Big Magic

If we are connected on Facebook and/or LinkedIn, you know that I have posted from time to time about Elizabeth Gilbert's book, Big Magic. She writes about people having a genius (not being a genius) as well as the fact that ideas have a life and go searching for someone to write them, make them or do whatever the idea wishes. She recounts having an idea for a novel that she set aside for a few years. She met Ann Patchett at an event where they were on a panel together. Gilbert tried to work on the novel but it just wasn't happening. It turns out that Ann Patchett started to write that novel (a few details were different). Gilbert and Patchett figured out that the idea left Gilbert and went to Patchett at the time they met. 

Gilbert also tells the story of a poet she met who would physically run after poems when she was a child. The poet could feel them coming and would run home from working in the fields so that she could write them down. Sometimes she wasn't fast enough. 

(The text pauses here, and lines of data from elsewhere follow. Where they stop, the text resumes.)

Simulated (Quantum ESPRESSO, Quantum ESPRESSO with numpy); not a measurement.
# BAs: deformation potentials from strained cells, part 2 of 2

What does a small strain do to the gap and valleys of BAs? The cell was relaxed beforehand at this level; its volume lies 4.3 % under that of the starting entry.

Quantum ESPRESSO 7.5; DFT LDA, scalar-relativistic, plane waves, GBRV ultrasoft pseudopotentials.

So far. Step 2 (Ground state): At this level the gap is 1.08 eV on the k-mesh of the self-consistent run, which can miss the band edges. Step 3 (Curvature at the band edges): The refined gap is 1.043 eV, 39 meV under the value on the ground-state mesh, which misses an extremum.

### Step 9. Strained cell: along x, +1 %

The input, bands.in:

So, what does this have to do with me? Occasionally I have a poem pop into my head and I have no clue where it came from. The poem insists on being written down. The one below even insisted that it be named what it wanted to be named, not what I was going to name it. 

This is it:



Mapped 

I am glad
that I was
the one along
with you on
the drive that
was mapped
by a hard
winter and
the things

that you said.

©2016 Kathryn Samuelson

This poem had nothing to do with my life at the time or even in the past. But, it was insistent that it be written down. 

I have had ideas for novels show up, keep me awake and not want to leave. I now politely ask them to move along, and I will suggest an author if I know that story fits that author's genre. Sometimes I just have to explain that I will not be writing the story, that it can rest a bit, but that it needs to find a different home.

What shape does big magic take for you?